The father’s presence on these pages, especially in the poems “Photograph, Meadville Driveway, 1977” and the book’s titular poem “R,” continues to hunt and seek closure and gain. The new car is a proud accomplishment and all of the neighbors come out. Robacker uses the word “wildebeest,” and the reader thinks it could be describing the new Impala or the father himself.
In R, the father carves his initial out of wood, during the end of a marriage, nails it the door. We feel his need for something permanent. We understand the need to mark territory like a hunter or perhaps show what he hunted already – and killed.
Robacker’s girl tries to escape the hunt. She takes various paths through the woods. Robacker’s girl attempts to escape through her adolescence. In “Aliens,” the girl is offered cocaine from a babysitter. And at the end of the poem:
I grew a tail and taller. Grew two heads.
I flew, too: my white hot spirit spinning off
lost in space. Something better out there. I believed.
The girl literally becomes a different beast in order to escape an imprisoned circumstance. On the facing page is the powerful “Delinquent,” where the girl attempts to shoplift. She gets caught. Robacker uses amazing details in this poem that captures the girl’s experience and sets the scene so truthfully. The name brands are a great addition. Robacker lists off “Greatlash” and “Kotex with wings” and “Purple rain nail polish.”
These overtly feminine objects oppose the posturing muscle of the father and the reader feels the girl’s vulnerability and her desire for control. The lists of details serve as breadcrumbs for the girl trying to navigate her way home – but to a new home where she feels safe.

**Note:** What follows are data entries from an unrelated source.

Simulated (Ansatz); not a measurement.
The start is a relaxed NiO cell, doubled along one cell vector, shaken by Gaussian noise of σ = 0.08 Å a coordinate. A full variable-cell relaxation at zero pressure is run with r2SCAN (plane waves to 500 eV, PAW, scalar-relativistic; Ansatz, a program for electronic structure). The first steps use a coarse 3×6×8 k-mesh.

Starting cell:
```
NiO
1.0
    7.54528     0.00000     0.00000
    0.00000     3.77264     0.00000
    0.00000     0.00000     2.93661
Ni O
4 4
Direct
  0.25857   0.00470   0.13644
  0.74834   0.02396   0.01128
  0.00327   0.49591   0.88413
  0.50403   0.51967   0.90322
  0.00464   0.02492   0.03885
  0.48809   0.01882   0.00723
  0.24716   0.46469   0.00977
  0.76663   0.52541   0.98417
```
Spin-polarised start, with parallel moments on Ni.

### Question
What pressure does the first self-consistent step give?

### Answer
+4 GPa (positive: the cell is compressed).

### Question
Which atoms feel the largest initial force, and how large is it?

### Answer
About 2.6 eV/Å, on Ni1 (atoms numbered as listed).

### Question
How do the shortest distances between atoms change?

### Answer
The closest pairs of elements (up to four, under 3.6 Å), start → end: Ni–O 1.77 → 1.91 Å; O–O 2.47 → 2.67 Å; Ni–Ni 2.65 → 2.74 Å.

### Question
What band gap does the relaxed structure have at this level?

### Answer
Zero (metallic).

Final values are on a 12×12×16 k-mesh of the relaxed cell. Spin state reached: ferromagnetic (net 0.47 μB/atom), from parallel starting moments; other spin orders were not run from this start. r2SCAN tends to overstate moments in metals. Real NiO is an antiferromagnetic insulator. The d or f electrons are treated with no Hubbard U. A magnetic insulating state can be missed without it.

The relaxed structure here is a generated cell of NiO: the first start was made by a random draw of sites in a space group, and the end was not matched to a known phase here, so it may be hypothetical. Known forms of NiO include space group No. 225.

Robacker depicts this alienation here in “Delinquent:”
Two detached parents
like warm, fleshy lobes
to push safety pins through
Flared nostril
Furrowed brow
Flipped lip
Control is the hold
I punch
inside of you.
The girl that Robacker portrays begins as a staggering fawn but grows into a force to be reckoned with, a figure who is strong with her eyes open. Who, years later, in one of the closing poems of the book, uses a deer to personify feelings of forgiveness toward her father.
In “The Deer in December,” the speaker still desires connection with her father at the end. The description of the deer is beautiful:
…mincing his feet
along my frosted garden
so tentative,
so carefully now.
As if you are sorry.
…My forgiveness
parcels itself out…
The reader feels Robacker’s evolution through these poems. The deer, like the speaker’s forgiveness, is soft and slow to surface, gentle to make footprints in the snow. The footprints will disappear when the snow melts, but the memory lingers, each time a little more vivid, easier to access.
Jennifer MacBain-Stephens is the author of two full-length poetry collections: Your Best Asset is a White Lace Dress (Yellow Chair Press, 2016) and The Messenger is Already Dead (forthcoming from Stalking Horse Press, March 2017.) Her work has been nominated for Best of the Net and the Pushcart Prize. She is also the author of nine chapbooks. Her chapbook She Came Out From Under the Bed, (Poems Inspired by the Films of Guillermo del Toro) is forthcoming from Dancing Girl Press. Recent work can be seen at or is forthcoming from Lime Hawk, Sweet Tree Review, Kestrel, The Chiron Review, Yalobusha Review, decomp, and Inter/rupture. Visit: http://jennifermacbainstephens.wordpress.com/.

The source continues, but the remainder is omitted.